Author Paul Wilborn and photographer/filmmaker David Audet will share stories, photos and graphics at an event that celebrates the publication of Wilborn’s new book, Cigar City: Tales From a 1980s Creative Ghetto, publishedApril 1, 2019 by St. Petersburg Press.
Cigar City is a collection of linked short stories about the young artists, writers, poets, musicians and actors who inhabited Tampa’s Ybor City in the 1980s. Drawn by urban authenticity and cheap rents, they created a surreal, chaotic, arts scene set against the backdrop of the empty cigar factories and shotgun shacks of Tampa’s immigrant district. The Ybor scene drew international artists like James Rosenquist, Jim Dine, Chuck Close, among many others and mirrored what was happening at the same time in other districts, including New York’s Alphabet City.
The stories are fictional but they capture the spirit of the district during that vibrant period. Photographs and graphics by Audet and Bud Lee, the internationally known photographer who was at the center of the Ybor arts renaissance, illustrate Cigar City.

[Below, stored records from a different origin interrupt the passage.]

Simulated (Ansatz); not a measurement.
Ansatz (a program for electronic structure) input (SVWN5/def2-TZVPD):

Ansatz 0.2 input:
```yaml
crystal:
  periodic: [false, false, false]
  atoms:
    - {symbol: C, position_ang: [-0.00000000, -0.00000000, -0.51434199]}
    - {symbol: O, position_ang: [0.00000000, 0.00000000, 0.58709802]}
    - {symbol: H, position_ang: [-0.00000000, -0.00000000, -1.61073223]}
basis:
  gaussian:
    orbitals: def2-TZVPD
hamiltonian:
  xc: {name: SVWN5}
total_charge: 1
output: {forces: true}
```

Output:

Both Wilborn and Audet worked closely with Lee, a photographer for Life, Esquire, Rolling Stone and other major publications. The three were among the founding members of the Artists and Writers Group, which produced surreal, multi-media arts events in Tampa and Sarasota, which drew thousands of revelers. They also produced the literary and arts journal, Tabloid. Lee died in 2015.
As a journalist, Wilborn won top writing awards while working for the St. Petersburg Times, the Tampa Tribune and the Associated Press. He is executive director of the Palladium Theater in St. Petersburg. Cigar City is his first work of fiction.
Audet is a photographer, filmmaker and teacher. He has continued to produce literary, film and other events under the non-profit Artists and Writers Group, including the annual Cuban Sandwich Show, Deep Carnivale and the Ybor
Festival of the Moving Image.
This event will include readings by Wilborn, and photos and graphics from the era by Audet and Lee.